What are your views on the Digital Revolution?
A unique multiplatform production for BBC Two is inviting people to contribute to an open and collaborative documentary on the way the web is changing our lives and the world.
Open source, content creation, being deleted from the web, e-learning, blogging and copyright are all hot topics on the blogs, with guests including Wikipedia creator Jimmy Wales and technology commentator Bill Thompson stirring up the debate.
The documentary makers are appealing to web users to help shape the Digital Revolution (working title) series due to air on BBC2 next year. Episode one director Philip Smith said: “We’re looking for characters and stories so that this is a human and accessible story that we’re telling, rather than an abstract one in a vacuum.”

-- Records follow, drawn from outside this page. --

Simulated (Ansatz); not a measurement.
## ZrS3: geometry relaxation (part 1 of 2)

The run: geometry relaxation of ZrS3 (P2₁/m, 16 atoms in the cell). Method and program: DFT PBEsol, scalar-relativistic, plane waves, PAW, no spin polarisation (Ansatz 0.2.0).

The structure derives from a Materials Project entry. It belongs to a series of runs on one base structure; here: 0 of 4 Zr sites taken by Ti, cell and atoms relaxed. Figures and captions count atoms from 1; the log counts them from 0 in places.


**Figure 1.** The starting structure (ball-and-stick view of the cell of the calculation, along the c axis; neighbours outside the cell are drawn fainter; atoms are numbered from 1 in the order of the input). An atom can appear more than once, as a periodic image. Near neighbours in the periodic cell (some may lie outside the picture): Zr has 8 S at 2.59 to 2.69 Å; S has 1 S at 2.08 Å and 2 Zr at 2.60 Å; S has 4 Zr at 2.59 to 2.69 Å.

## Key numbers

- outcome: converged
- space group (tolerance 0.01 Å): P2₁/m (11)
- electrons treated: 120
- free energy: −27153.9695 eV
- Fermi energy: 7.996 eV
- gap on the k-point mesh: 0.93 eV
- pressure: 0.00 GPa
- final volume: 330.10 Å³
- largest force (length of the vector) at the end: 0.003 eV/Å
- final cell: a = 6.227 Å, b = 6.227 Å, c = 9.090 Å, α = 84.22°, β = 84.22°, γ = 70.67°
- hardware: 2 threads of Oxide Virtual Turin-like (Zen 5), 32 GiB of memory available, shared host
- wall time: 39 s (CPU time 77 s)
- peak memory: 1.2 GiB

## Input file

The programme will focus on four parts including power on the web, impact on the nation state, impact on economics and the impact on human beings. The content is still in the early production stages and open for
collaboration with the web communities around their subjects through the blog, Twitter and Delicious bookmarks at www.delicious.com/digitalrevolution
The programmes are hoping to be directly influenced in their thinking and scripting by the web in these preliminary stages, so join the discussions on their blog at http://www.bbc.co.uk/blogs/digitalrevolution
The documentary will be presented by Aleks Krotoski, an academic and journalist who writes about and studies technology and interactivity. She is completing a PhD in social psychology, examining how information spreads around social networks online, and also writes for the Guardian.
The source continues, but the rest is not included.